ADR-0005: Prefer eventual consistency over enforced process

Status	Accepted
Date	2026-04-24
Deciders	[email protected]
Related	ADR-0002, ADR-0004, Feature #473

1. Context

The Event and Membership system supports a small live-events operation: registration desks under time pressure, volunteers running stock rooms, timing systems that occasionally misfire, and admin that happens after the event when someone has time to sit down and catch up. The software is one tool among many; it does not own the workflow.

Two design philosophies are in tension:

Enforced process. The software treats each formal workflow step as a precondition. If step N is skipped, step N+1 fails loudly. Data stays consistent at the cost of forcing operators to complete every step in order — even when the physical reality has already moved past that step.
Eventual consistency. The software accepts out-of-sequence events, missing triggers, and informal handovers as part of reality. Each deliberate transition is idempotent; each trigger is a signal, not a gate. Data converges to truth when later events provide the missing context.

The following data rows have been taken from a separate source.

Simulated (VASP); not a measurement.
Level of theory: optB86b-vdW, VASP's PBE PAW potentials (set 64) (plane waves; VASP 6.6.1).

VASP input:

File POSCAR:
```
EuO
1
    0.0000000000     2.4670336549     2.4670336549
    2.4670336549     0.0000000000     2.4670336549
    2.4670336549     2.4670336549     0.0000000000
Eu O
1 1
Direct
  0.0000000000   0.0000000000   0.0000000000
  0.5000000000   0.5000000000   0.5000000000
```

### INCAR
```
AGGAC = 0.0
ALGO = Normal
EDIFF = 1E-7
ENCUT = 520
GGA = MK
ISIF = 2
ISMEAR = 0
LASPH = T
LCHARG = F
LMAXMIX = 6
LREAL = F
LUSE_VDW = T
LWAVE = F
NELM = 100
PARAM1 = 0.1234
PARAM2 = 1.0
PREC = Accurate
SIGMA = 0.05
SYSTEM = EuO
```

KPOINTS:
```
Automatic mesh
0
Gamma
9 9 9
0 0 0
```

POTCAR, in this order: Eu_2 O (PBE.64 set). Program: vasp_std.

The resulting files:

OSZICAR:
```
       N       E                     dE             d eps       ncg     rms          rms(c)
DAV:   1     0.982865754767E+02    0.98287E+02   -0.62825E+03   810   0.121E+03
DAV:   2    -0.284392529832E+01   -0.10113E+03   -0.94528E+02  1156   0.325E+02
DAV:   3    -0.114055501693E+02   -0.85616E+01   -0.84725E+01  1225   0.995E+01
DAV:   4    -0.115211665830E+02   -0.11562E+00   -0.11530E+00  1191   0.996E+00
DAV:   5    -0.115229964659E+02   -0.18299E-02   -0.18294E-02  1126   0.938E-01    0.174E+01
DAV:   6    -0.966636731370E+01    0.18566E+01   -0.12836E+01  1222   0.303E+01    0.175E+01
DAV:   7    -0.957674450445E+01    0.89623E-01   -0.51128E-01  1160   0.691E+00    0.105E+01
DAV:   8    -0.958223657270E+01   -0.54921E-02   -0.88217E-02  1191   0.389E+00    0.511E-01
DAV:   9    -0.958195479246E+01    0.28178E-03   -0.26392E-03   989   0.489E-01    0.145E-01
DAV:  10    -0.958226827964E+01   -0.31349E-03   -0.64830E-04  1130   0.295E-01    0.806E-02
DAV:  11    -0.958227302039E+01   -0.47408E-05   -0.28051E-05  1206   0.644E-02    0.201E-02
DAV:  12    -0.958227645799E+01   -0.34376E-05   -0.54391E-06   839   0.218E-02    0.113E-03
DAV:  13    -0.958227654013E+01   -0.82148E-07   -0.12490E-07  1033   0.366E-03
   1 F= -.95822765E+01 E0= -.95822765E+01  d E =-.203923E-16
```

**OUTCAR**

Enforced process looks tidy on paper but punishes the busiest people in the system. Eventual consistency is messier to document but matches how live events actually run. The whole set of decisions we’ve taken on the number-lifecycle state machine points the same direction; it’s worth naming the pattern explicitly so future features follow it consistently.

2. Decision

When designing new workflows that span operator action and data capture, prefer eventual consistency:

Accept implicit transitions. If the system receives a signal that is only valid after a formal step, and that step was skipped, infer the step from the signal. Record the inference in the audit trail but do not reject the signal. (ADR-0002 — IN_STOCK result row → implicit issuance.)
Make stamps monotone. Timestamps that represent "most recent" should advance only. Re-imports, out-of-order processing, and replay must not corrupt the signal. (ADR-0004 — last_used.)
Make transitions idempotent. The same trigger firing twice should produce the same end state. A result row encountering an already-IN_USE number re-stamps last_used without writing a duplicate log entry.
Separate audit from state. race_number_state_log captures what happened; race_number.state captures where the number is now. These are different questions; the state machine does not reconstruct history, and the audit log does not drive business rules.
Reject only when a human must decide. ADR-0003 rejects UNFIT → IN_USE because the four possible real-world causes have four different resolutions. "A human must decide" is the bright line for rejection; "the process wasn’t followed" is not.

3. Consequences

3.1. Positive

Operators can do their job without fighting the system. Registration desks, stock rooms, and admin desks all work at their own cadence.
The system is resilient to sequencing errors: out-of-order events, missed triggers, duplicate imports, and replay all converge to the same end state.
The audit log remains the canonical record of what happened; the state fields give a fast answer to where we are now. Each question has one right place to look.
New features can be added incrementally without requiring ops to change their habits.

3.2. Negative

Mid-flight state can be misleading. A number that has been physically handed to a participant but not yet raced may still show as IN_STOCK in a stock-count query until the result lands. Downstream consumers that need point-in-time accuracy have to consult the audit log, not the state.
There is a ceiling on data quality: if no trigger ever arrives (participant DNF, no result row, no return scan), the system will never reconcile. A number handed out and never seen again stays IN_STOCK indefinitely. Periodic stock-takes are the compensating control.
Discipline around the audit log matters. If a caller bypasses the service and writes state directly, the log diverges from reality and the self-healing guarantee breaks. ADR-0001 is the structural mitigation.
"The system will figure it out" is not an excuse for sloppy process. Self-healing lowers the cost of a missed step, but the formal process still exists and ops training should still teach it — the tolerant semantics are a safety net, not a design intent.

3.3. Neutral

Some decisions still require enforcement (e.g. DESTROYED is terminal; you cannot resurrect a disposed number via any trigger). Those are recorded in the state machine itself, not in this ADR.

4. Self-healing examples

These are the concrete points where the pattern shows up, as of 2026-04-24:

IN_STOCK → IN_USE via result import. Formal issuance skipped; the result row is enough evidence; state catches up. (ADR-0002)
last_used advances, never retreats. Historical re-imports cannot corrupt the pick-list signal. (ADR-0004)
IN_USE re-stamp is silent. Repeated result imports for the same (number, event) do not duplicate log rows; only the first transition writes.
Return-scan tolerates any source state. A stock-take scan for a number already IN_STOCK is a no-op, not an error. Ops can run the scan without first checking the state.
Implicit orphan re-linking. recordNumberAssignment accepts a number in ISSUED/IN_USE with person_id = NULL (orphan state from migration or partial returns) and re-links the person without changing state.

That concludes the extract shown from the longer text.